Wilson-Mohr has over 130 employees and serves customers from 12 offices spanning a 10-state geography.

What was changing?
In the late 1980s, Wilson-Mohr’s original owners were approaching retirement and the organization was facing a time of transition. As new CEO Dennis Floro came on board, he realized that the company couldn’t be satisfied with the status quo—it needed a successful growth strategy that would serve not only its customers but also its current employees and the generations of employees to come.

Dennis notes, “We knew we’d need to make some changes going forward, but one aspect of the original company we wanted to build on was its people orientation or culture. Wilson-Mohr has always put its employees first. In simplest terms, “A company is its employees and how they own their job.”

That’s a philosophy Wilson-Mohr has worked hard to maintain. In the years since Dennis’s arrival, management has promoted employee committees and encouraged employee involvement, not only in the business of Wilson-Mohr but in volunteer and civic activities as well. The employees have responded enthusiastically. However, as the company continued to grow and expand, management realized they needed employees to be not only participants, but active partners and drivers in building the company’s culture of change.

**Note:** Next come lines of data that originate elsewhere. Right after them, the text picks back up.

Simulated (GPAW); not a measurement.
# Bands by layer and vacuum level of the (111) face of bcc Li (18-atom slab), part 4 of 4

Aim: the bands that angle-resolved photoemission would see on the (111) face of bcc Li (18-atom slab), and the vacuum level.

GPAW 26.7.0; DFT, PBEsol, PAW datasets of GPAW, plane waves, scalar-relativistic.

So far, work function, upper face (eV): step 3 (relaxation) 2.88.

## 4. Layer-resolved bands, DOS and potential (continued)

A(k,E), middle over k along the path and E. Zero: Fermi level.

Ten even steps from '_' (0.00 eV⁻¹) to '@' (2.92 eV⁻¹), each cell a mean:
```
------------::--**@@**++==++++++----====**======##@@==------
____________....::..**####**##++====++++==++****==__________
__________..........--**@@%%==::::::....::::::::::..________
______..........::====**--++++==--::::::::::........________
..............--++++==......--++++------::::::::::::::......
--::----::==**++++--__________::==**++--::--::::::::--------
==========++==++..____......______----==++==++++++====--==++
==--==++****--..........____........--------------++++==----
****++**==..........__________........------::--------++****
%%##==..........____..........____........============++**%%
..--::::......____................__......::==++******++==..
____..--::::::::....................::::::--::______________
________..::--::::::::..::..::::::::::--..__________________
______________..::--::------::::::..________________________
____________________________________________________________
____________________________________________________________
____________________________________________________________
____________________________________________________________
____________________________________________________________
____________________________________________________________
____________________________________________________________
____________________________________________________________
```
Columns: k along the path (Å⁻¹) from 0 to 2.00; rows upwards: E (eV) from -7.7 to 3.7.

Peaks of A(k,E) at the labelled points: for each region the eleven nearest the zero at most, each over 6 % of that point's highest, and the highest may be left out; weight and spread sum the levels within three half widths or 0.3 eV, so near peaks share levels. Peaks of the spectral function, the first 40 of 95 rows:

To further complicate the changes taking place, Wilson-Mohr faced the challenge of operating in a narrow but highly changeable market. Says Dennis, “We basically provided burner and boiler control products and systems. When the market did well, and plants had money for upgrades, we did well. When their budgets struggled, we struggled.”

What did they do?
Dennis and his management team knew the company needed to diversify in order to better withstand market swings. The company has grown from $3 million in revenue in 1988 to $50 million this year, with a future goal of becoming a $100 million by 2015. The company began looking at broader opportunities to provide process controls, not just for boilers but throughout plants and in field instrumentation. In 1997, Wilson-Mohr developed a comprehensive strategic plan. Wilson-Mohr started by adding new lines of products and then in 1999 they began acquiring companies. To date Wilson-Mohr has successfully integrated five companies that have helped add to the diversification they were looking for. Wilson-Mohr now has expertise in Burners and Blowers as well as HVAC parts and Building Automation Controls.

About three years ago, the company began looking for a more formalized, structured approach to help integrate the culture of Wilson-Mohr into the new acquisitions as well as get rid of roadblocks that were preventing them from their goal of $100 million.

Drawing on its core philosophy of involving employees, the company decided to seek an outside expert to present a keynote address about change at an upcoming employee meeting. The company was set on working with a partner who had extensive experience. Notes Dennis, “It gets very lonely trying to drive change by yourself. It’s important to hear from people who have been there.” Wilson-Mohr spoke with a number of organizations, and was ultimately led to Spencer Johnson Partners (SJP). Dennis recalls, “We were impressed by the fact that SJPwas working with large, credible, high profile companies. We concluded that if this approach was good enough for those companies, it was good enough for us.”

The initial keynote address went well. Says Dennis, “The sales meeting presentation made people aware that change was happening, and that one person can’t change another person. Everybody is personally responsible for how they react to and handle change.”

Wilson-Mohr then asked for additional training, and SJP began conducting Gaining Change Skills workshops for employees and Team Tool training for company leaders. Several sessions have now been conducted, and every employee in Houston, the company’s headquarters, has completed the training.

What results have they seen?
The results have exceeded expectations. Says Dennis, “It’s been an unbelievable thing to watch. It’s always exciting to watch people come into a room with their arms all folded up, and then watch them gradually relax. By the end, we are all laughing at ourselves and identifying with others who are in the middle of the change process. People move to the realization that they really do control how they feel.

“The training really does show people how to walk through this, and because they participate in it, they own it,” Dennis continues. “If we have any regrets about the skills and process they taught us, it’s only that we didn’t meet SJP back in 1997 when we first developed our strategic plan. But now we are making up for lost time!”

Says SJP consultant Curt Garbett, “The thing Spencer Johnson Partners likes best about working with Wilson-Mohr is that their people have done it and internalized it. They are also asking for continued help, coaching and guidance because they know it will make a difference in their success.”

What’s Next?
Wilson-Mohr next plans to take the training to its Denver, Salt Lake and Phoenix branches, and additional presentations and training sessions are planned to drill further down into the change process and provide additional knowledge and tools. Says Dennis, “Our goal is that a year from now, when employees face challenges or obstacles, these skills are so ingrained in them that they go directly to the tools they’ve acquired—and that those tools become the business standard on how we deal with change.”